The Apollonia medieval monastery and its landscaping were recently rehabilitated under an EU-funded €700,000 project to boost tourism in the country’s second largest cultural heritage destination.
Established in the 7th century B.C., by Greek settlers, the ancient city of Apollonia is located 11 km to the west of the modern city of Fier.
Among the most interesting monuments worth visiting are the Bouleterion (city council), the library, the triumphal arch, the temple of Artemis, the Odeon built in the 2nd century B.C., the two-storey 77 m long Stoa, a theater with a capacity 10,000 spectators, and the Nymphaeum, a monumental water fountain covering an area of 2000 m2.
The Apollonia park also features a museum with some of the most important artifacts discovered in the park.
Closed down on safety grounds in the early 1990s, the archaeological museum of Apollonia, reopened its doors in December 2011 after 20 years. The reopened museum in the south-western district of Fier, restored under UN assistance, features 750 archaeological items and ancient coin treasuries, previously stored at the Archaeology Institute of Tirana.
With a capacity of 10,000 to 12,000 seats, the Apollonia Theatre was one of the biggest of its kind in the Mediterranean and is the biggest ancient construction in Albania along with the Durres amphitheater.

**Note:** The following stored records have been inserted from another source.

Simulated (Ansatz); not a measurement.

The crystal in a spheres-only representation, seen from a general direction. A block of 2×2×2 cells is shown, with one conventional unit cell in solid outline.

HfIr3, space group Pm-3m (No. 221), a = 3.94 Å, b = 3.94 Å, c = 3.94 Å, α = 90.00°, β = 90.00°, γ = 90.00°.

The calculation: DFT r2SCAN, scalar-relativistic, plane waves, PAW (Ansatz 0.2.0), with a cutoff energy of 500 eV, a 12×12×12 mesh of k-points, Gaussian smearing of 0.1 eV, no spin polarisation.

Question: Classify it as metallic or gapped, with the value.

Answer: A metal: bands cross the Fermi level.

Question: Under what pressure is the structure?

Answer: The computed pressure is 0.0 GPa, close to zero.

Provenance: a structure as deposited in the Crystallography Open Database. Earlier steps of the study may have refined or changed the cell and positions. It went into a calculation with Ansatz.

Established as a local assembly and theatrical site, the theater turned into an arena for gladiator and animal fights. The theater’s activity stopped in the 4th century AD after its collapse.
A German-Albanian archaeological mission has been conducting excavations in Apollonia for more than a decade.
Excavations in the Apollonia park began during World War I by Austrian archaeologists. The process continues as it is believed that most of the city is still deep below Apollonia’s hills.